AUBURN, Ala. - Auburn's baseball players can leave off the nametags when they meet Karl Nonemaker. The Tigers new assistant coach has seen them before, on television.

"I must have seen them play on TV seven or eight times this year," said Nonemaker, who would flip on the SEC Network after coming home from helping coach 58 games at Old Dominion.

"I got to watch them play a lot," he said. "It was exciting. It seems like the culture was really good. The guys looked like they really competed. It was exciting watching the run they made early in the SEC, and obviously watching Keegan Thompson and Casey Mize pitch back-to-back was something you could tell that, `Wow, this is something pretty special.'"
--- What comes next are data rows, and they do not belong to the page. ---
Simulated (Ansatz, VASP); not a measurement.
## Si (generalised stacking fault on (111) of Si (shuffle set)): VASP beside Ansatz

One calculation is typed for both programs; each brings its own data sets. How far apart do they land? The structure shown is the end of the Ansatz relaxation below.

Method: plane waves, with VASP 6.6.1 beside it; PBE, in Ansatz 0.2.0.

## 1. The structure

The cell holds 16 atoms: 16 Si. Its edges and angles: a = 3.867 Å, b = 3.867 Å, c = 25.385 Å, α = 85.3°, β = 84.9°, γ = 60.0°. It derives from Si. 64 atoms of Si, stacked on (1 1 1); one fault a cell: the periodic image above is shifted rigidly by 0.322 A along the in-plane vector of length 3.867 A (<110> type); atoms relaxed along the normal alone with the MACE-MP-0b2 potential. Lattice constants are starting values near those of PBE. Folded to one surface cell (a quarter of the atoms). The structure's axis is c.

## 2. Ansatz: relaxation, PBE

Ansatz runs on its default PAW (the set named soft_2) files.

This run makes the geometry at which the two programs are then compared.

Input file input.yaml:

Nonemaker, who broke into the business as an assistant at Auburn from 2005-07, spent six seasons at ODU, an assistant coach and recruiting coordinator for former Auburn assistant Chris Finwood.

"He's a fantastic person," Finwood said. "He's a fantastic dad, husband, man. He's extremely loyal, extremely smart. Got a great work ethic. He understands the game. He knows what he's getting into. I don't think there could be any shock value being at that level.

"He's a good baseball coach, too. He knows hitting. He's been around a lot of good people in his career so far and I think he's learned a lot from them."

Finwood is confident Nonemaker will excel as Auburn's recruiting coordinator.

"We've had to evaluate at a high level, and certainly, it's not the SEC," said Finwood, who offered ODU's Zach Rutherford as an example of Nonemaker's eye for talent.

"Our shortstop was an unrecruited, undrafted guy out of high school. We were his only offer," Finwood said. "He's going to probably go in the second round tonight. So he can evaluate, he can project. He's coached some guys who are high-level players. I don't think that will be an issue for him, making that transition to just having to do more of it."



Former Auburn coach Hal Baird remembers a Plainsman Park visit with Nonemaker, a former All-SEC outfielder at Vanderbilt, early in Nonemaker's career.

"The thing that just jumped out. Even at a very young time in coaching, he just was very, very bright," Baird said. "You could tell by his observations and his intuition. He would see a game and make comments about hitting.

"And I thought, `This guy is really going to be a good young coach,' because he not only was a good player, but I think he understands why he was a good player. That's critical in evaluating talent.

"He was a terrific outfielder at Vanderbilt. I had the privilege of coaching against him. I'm tickled to death that he's joining the Auburn staff. He has all of the intangibles and tangibles to be a terrific addition to Butch's staff. I think it's an excellent hire and would seem to fill exactly the need Butch was looking for. A bright young guy to find players and bring them in and help develop them once they get here."

Auburn coach Butch Thompson worked with Nonemaker on the Plains in 2006-2007.

"I think Karl is in that sweet spot where in three years, he's going to be known as the best recruiter in the country," Thompson said. "He checks so many boxes. It's a lengthy list of boxes that he checked.

"I'm into winning ballgames and what's best for our players and what keeps building our program to the highest possible level Auburn baseball can be. I wanted the best name, and I do think he's a splash. At the end of this day, it resonated. `This is the guy unequivocally; this is the right man for the job.'"

Nonemaker says the trust he and Thompson developed during their two seasons together set the stage for them to reunite a decade later.

"We stayed in touch over the years and the opportunity to work with him again at a place like Auburn was something that I just couldn't ever pass up," Nonemaker said.

"It is always about the people and the relationships," he said. "And the most exciting thing about Auburn is that Auburn Baseball will attract the very best because of how special the place is. What I am most excited about is working with some of the best people and coaches in America and attracting top-notch student-athletes."

Even though he's been gone from Auburn for 10 years, Karl Nonemaker says a part of him never left.

"I've obviously followed Auburn," he said. "Because Auburn is one of those places that, once you're there, there's always a part of it with you."